Re: checkpointer continuous flushing - Mailing list pgsql-hackers

From Fabien COELHO
Subject Re: checkpointer continuous flushing
Date
Msg-id alpine.DEB.2.10.1601071613040.5278@sto
Whole thread Raw
In response to Re: checkpointer continuous flushing  (Andres Freund <andres@anarazel.de>)
Responses Re: checkpointer continuous flushing
List pgsql-hackers
Hello Andres,

>> One of the point of aggregating flushes is that the range flush call cost
>> is significant, as shown by preliminary tests I did, probably up in the
>> thread, so it makes sense to limit this cost, hence the aggregation. These
>> removed some performation regression I had in some cases.
>
> FWIW, my tests show that flushing for clean ranges is pretty cheap.

Yes, I agree that it is quite cheap, but I had a few % tps regressions 
in some cases without aggregating, and aggregating was enough to avoid 
these small regressions.

>> Also, the granularity of the buffer flush call is a file + offset + size, so
>> necessarily it should be done this way (i.e. per file).
>
> What syscalls we issue, and at what level we track outstanding flushes,
> doesn't have to be the same.

Sure. But the current version is simple, efficient and proven by many 
runs, so there should be a very strong argument to justify a significant 
benefit to change the approach, and I see no such thing in your arguments.

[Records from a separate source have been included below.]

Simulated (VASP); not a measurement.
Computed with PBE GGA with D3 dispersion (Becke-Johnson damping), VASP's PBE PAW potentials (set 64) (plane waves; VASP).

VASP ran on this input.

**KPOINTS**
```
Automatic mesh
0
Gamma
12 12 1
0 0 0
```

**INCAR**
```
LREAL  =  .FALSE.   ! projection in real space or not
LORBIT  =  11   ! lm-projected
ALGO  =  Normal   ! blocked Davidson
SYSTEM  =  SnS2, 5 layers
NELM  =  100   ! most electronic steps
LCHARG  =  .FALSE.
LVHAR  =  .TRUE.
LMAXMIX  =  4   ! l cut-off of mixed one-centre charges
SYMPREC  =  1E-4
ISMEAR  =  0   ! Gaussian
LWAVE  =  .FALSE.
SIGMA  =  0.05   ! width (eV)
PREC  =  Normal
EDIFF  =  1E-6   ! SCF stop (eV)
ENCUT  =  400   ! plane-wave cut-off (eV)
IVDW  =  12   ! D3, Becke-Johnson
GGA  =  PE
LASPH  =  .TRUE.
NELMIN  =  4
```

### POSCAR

For me the current approach is optimal for the checkpointer, because it 
takes advantage of all available information to perform a better job.

>> Once buffers are sorted per file and offset within file, then written
>> buffers are as close as possible one after the other, the merging is very
>> easy to compute (it is done on the fly, no need to keep the list of buffers
>> for instance), it is optimally effective, and when the checkpointed file
>> changes then we will never go back to it before the next checkpoint, so
>> there is no reason not to flush right then.
>
> Well, that's true if there's only one tablespace, but e.g. not the case
> with two tablespaces of about the same number of dirty buffers.

ISTM that in the version of the patch I sent there was one flushing 
structure per tablespace each doing its own flushing on its files, so it 
should work the same, only the writing intensity is devided by the number 
of tablespace? Or am I missing something?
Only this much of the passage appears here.